Analyzing the licenses of all 11,000+ GBIF registered datasets

How much GBIF mediated data can be legally used easily? A collaborative analysis.

• Peter Desmet

Image by Peter Desmet

In my previous post, I highlighted the legal issues showing 13,297 American bullfrog records downloaded from GBIF on a map. 96% of those records had no or a non-standard data license, making data use legally cumbersome.

But how much of this applies to all 417+ million occurrence records in GBIF? How challenging is GBIF’s 2014 mission to provide a machine readable, standard license for all datasets? Fellow Datafable1 member Bart Aelterman and I tried to figure out.

Methodology

We used the GBIF registry API to obtain the metadata for all 11,000+ GBIF registered datasets and in particular the rights field, which is where data publishers can provide the license under which the dataset is published. We then created a unique list of all licenses used, which we annotated with parameters such as use allowed and attribution required. This information was joined back with the dataset information to get an idea of the distribution of certain types of licenses over all datasets and occurrence records. We also documented the guidelines we used for annotating these licenses.

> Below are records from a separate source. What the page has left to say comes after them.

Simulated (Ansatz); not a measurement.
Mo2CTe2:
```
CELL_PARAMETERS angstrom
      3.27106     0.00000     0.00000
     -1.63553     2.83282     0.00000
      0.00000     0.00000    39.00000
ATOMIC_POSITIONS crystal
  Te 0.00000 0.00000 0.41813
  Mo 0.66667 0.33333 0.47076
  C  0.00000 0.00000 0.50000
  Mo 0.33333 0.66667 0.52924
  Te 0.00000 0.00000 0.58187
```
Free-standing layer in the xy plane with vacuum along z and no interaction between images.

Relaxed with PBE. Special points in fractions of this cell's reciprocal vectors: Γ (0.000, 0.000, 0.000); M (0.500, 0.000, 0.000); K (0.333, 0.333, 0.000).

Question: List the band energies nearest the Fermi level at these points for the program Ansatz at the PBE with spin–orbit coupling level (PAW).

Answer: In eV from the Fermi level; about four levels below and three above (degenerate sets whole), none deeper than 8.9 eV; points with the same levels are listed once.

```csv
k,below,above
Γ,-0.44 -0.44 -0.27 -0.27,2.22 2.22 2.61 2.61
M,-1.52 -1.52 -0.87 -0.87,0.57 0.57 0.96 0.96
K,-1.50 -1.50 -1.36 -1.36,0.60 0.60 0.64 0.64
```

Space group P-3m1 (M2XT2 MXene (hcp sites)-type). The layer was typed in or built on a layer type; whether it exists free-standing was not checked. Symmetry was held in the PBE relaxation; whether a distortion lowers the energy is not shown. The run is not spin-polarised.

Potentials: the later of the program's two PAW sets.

In total we analyzed 11,974 datasets2, representing 415,927,654 occurrences. The first thing we noticed is that only 10% of those datasets (26% of the occurrences) have a license. This is problematic (see further), but it had the welcome side effect that we “only” had to annotate 432 different licenses.

All code and data3 for this project are available on GitHub. #openresearch #ftw

Results

Overview of the licenses used

License # of datasets # of records % of records GBIF practice? Open data?
CC0 105 2,155,108 0.5% yes yes
CC BY 8 2,240,674 0.5% yes yes
ODC-By 11 567,675 0.1% yes yes
CC BY-SA 16 450,421 0.1 no yes
ODbL & DbCL 3 864 0.0% no yes
CC BY-NC 10 4,308,627 1.0% expected by some no
CC BY-NC-SA 17 569,040 0.1% no no
CC BY-NC-ND 1 26,132 0.0% no no
Non-standard license 1,069 100,062,731 24.1% ? ?
No license 10,734 305,546,382 73.5% ? ?

Standard licenses

Ignoring for a moment that CC0 is the only sensible license for data, a standard license (Creative Commons or Open Data Commons) is at least standardized and easy to understand. Only 1.4% of all datasets however (2% of all occurrences) are published with a standard license.

Data dedicated to the public domain under CC0 represents an even smaller percentage: 0.9% of all datasets (0.5% of all occurrences). The silver lining is that most data publishers who choose a standard license, choose CC0 (105 datasets).

Interpreting the other licenses

All other data are provided with no or a non-standard license, with a percentage similar to the bullfrog sample (98% vs 96% of the occurrences). These data are in a legal gray zone: it’s a mixture of legalese, norms, restrictions, agreements, or in most cases no information at all. It is up to every data user to figure out the details.

We tried to lift some of that burden by interpreting all these licenses, extracting some characteristics, but it should be clear that this is an attempt4 that should only be used with caution. The results are presented in the charts below. You can click the legends to toggle parts of the chart.

Datasets

Occurrences

Conclusion

Our analysis of the licenses of all 11.000+ GBIF registered datasets shows a bleak picture. Very few GBIF registered datasets can be easily and legally used, let alone without restrictions. This is mainly due to data being published with no or a non-standard license.

Fixing this is crucial, and GBIF’s 2014 mission to provide a machine readable, standard license to all datasets is a step in the good direction. We hope our analysis (which can be run again) and guidelines already help with:

The Secretariat would review existing metadata provisionally to assign5 each current data set to one of these categories and would then communicate with data publishers to confirm the assignment. [source]

More importantly, this mission should be used as an opportunity to make the rights field mandatory, require CC0, and shift the discussion about ethical data use (including attribution) to norms rather than ill-suited legal tools.

  1. To combine our skills and organize some of our extracurricular activities, we started a team of open data enthusiasts called Datafable. The results of our first project was published by GBIF last week. 

  2. These include checklist and occurrence datasets. Obviously, only occurrence datasets are represented in the results for occurrences. 

  3. Additional legal issue: what license applies to the metadata of GBIF registered datasets? Can we publish even part of it on a GitHub repository? Note that metadata does include creative content, and some of it is even published as data papers. 

  4. We considered an alternative interpretation, taking into account the GBIF use agreement (DUA). Jonathan A. Rees pointed out however that a DUA can only add restrictions or conditions, but never grant permissions (only copyright holders have the legal standing to do so). In other words, the GBIF DUA does not solve the situation of having no license: users still have to figure out the legal implications. See this issue for the whole discussion. 

  5. The characteristics we assigned to the licenses (commercial use allowed, notification required, etc.) could even be provided as machine tags on the GBIF portal, allowing users to already get some indication of what is allowed/required.